We can also experiment with other layout design argument such as tl.pos, tl.cex, tl.offset, cl.pos, cl.cex and cl.offset,

Working with mixed layout

With corrplot package, it is possible to design corrgram with mixed visual matrix of one half and numerical matrix on the other half. In order to create a coorgram with mixed layout, the corrplot.mixed(), a wrapped function for mixed visualisation style will be used.

Show the code
corrplot.mixed(wine.cor, 
               lower = "ellipse", 
               upper = "number",
               tl.pos = "lt",
               diag = "l",
               tl.col = "black")

Notice that argument lower and upper are used to define the visualisation method used. In this case ellipse is used to map the lower half of the corrgram and numerical matrix (i.e. number) is used to map the upper half of the corrgram. The argument tl.pos, on the other, is used to specify the placement of the axis label. Lastly, the diag argument is used to specify the glyph on the principal diagonal of the corrgram.

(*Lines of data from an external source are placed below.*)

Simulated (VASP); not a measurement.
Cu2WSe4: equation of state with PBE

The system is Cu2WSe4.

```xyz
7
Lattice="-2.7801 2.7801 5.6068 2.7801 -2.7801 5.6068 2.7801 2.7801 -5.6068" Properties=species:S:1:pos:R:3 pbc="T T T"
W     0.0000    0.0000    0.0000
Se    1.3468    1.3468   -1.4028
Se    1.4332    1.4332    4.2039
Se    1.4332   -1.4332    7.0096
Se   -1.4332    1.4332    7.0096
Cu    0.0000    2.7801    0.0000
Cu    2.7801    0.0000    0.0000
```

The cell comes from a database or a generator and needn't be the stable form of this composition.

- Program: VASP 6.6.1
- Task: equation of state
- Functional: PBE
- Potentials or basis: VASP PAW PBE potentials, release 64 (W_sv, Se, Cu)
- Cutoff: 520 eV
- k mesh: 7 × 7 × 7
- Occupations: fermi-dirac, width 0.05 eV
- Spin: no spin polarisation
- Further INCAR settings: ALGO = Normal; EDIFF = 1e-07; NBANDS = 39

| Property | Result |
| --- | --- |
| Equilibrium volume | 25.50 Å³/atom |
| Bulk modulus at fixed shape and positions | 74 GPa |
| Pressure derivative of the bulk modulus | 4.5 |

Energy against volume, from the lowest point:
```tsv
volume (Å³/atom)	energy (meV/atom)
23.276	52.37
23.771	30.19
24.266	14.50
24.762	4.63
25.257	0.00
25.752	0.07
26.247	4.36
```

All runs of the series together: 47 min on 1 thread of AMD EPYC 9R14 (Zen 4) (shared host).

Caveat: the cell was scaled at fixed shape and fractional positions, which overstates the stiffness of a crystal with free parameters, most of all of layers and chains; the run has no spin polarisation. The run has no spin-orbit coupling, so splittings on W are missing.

11.5.1 Combining corrgram with the significant test

In statistical analysis, we are also interested to know which pair of variables their correlation coefficients are statistically significant.

Thee figure below shows a corrgram combined with the significant test. The corrgram reveals that not all correlation pairs are statistically significant. For example the correlation between total sulfur dioxide and free sulfur dioxide is statistically significant at significant level of 0.1 but not the pair between total sulfur dioxide and citric acid.

We can use the cor.mtest() to compute the p-values and confidence interval for each pair of variables.

Show the code
wine.sig = cor.mtest(wine.cor, conf.level= .95)

We can then include the results in the p.mat argument of corrplot() function.

Show the code
corrplot(wine.cor,
         method = "number",
         type = "lower",
         diag = FALSE,
         tl.col = "black",
         tl.srt = 45,
         p.mat = wine.sig$p,
         sig.level = .05)

Reorder a corrgram

Matrix reorder is very important for mining the hiden structure and pattern in a corrgram. By default, the order of attributes of a corrgram is sorted according to the correlation matrix (i.e. “original”). The default setting can be over-write by using the order argument of corrplot(). Currently, corrplot package support four sorting methods, they are:

  • “AOE” is for the angular order of the eigenvectors. See Michael Friendly (2002) for details.

  • “FPC” for the first principal component order.

  • “hclust” for hierarchical clustering order, and “hclust.method” for the agglomeration method to be used.

    • “hclust.method” should be one of “ward”, “single”, “complete”, “average”, “mcquitty”, “median” or “centroid”.
  • “alphabet” for alphabetical order.

“AOE”, “FPC”, “hclust”, “alphabet”. More algorithms can be found in seriation package.

Show the code
corrplot.mixed(wine.cor, 
               lower = "ellipse", 
               upper = "number",
               tl.pos = "lt",
               diag = "l",
               order="AOE",
               tl.col = "black")

Reordering a correlation matrix using hclust

If using hclust, corrplot() can draw rectangles around the corrgram based on the results of hierarchical clustering.

Show the code
corrplot(wine.cor, 
         method = "ellipse", 
         tl.pos = "lt",
         tl.col = "black",
         order="hclust",
         hclust.method = "ward.D",
         addrect = 3)

11.6 References

  • Michael Friendly (2002). “Corrgrams: Exploratory displays for correlation matrices”. The American Statistician, 56, 316–324.

  • D.J. Murdoch, E.D. Chow (1996). “A graphical display of large correlation matrices”. The American Statistician, 50, 178–180.